Sent in by J.G. Salm to the Oud-Amsterdammer:
februari 2014
I had just turned 3 and my mother wanted to go see the Canadians. My father didn’t feel like going. She went into town with an elderly neighbor who also wanted to witness the events and I was in the baby carriage. The Dam was terribly crowded and we were at the Dam somewhere near the Nieuwendijk and Damrak and it felt to me like we were there for a very long time.
Suddenly people were shouting that the Canadians were not coming because they had supposedly been stopped by the Germans at the Berlagebrug (a bridge across the Amstel).
People got restless and suddenly the windows and doors were opened at the Groote Club and we saw people in the windows.
Then, all of a sudden, a volley of gunshots, panic broke out and everybody fell down on the street. I remember very distinctly that a young man fell on top of me, his whole face was bleeding and blood was pouring out of his ears and mouth and still they were shooting. Then an elderly man pulled me out from under the young man but my mother yelled: “Give me my child!”

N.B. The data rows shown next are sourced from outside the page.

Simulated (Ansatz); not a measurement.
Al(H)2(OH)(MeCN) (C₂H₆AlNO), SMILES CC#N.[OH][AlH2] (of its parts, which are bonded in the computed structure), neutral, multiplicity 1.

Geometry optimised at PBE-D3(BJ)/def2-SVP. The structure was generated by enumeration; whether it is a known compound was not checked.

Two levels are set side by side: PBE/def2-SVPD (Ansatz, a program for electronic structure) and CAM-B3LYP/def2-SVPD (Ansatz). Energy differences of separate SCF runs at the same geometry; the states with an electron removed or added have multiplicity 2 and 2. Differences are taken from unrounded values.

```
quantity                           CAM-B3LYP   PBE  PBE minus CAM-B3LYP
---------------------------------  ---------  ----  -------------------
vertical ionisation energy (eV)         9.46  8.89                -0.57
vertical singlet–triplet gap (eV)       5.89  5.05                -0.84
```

Somehow we ended up in Hotel-Restaurant De Roode Leeuw and there, with a lot of other people, we sat under the billiard table for a long long time. Everybody was really scared, because bullets were also fired into the restaurant. At 7 pm we could finally leave. There was a man with a horse and carriage and for 25 guilders a person he took us and some others to the Berlagebrug where we had to get off. My mother carried me to our house in the Vrolikstraat because my carriage had gotten lost in the melee. The neighbor brought it back later.
According to the news back then there were 46 dead.
Lost articles from the Dam were displayed in the Zuiderkerk for a couple of days; my mother had lost a shoe but it was never found.
I remember all this very clearly even though I was just a little boy and I never forgot this horrible event. I still avoid large crowds, I’d rather take a longer route.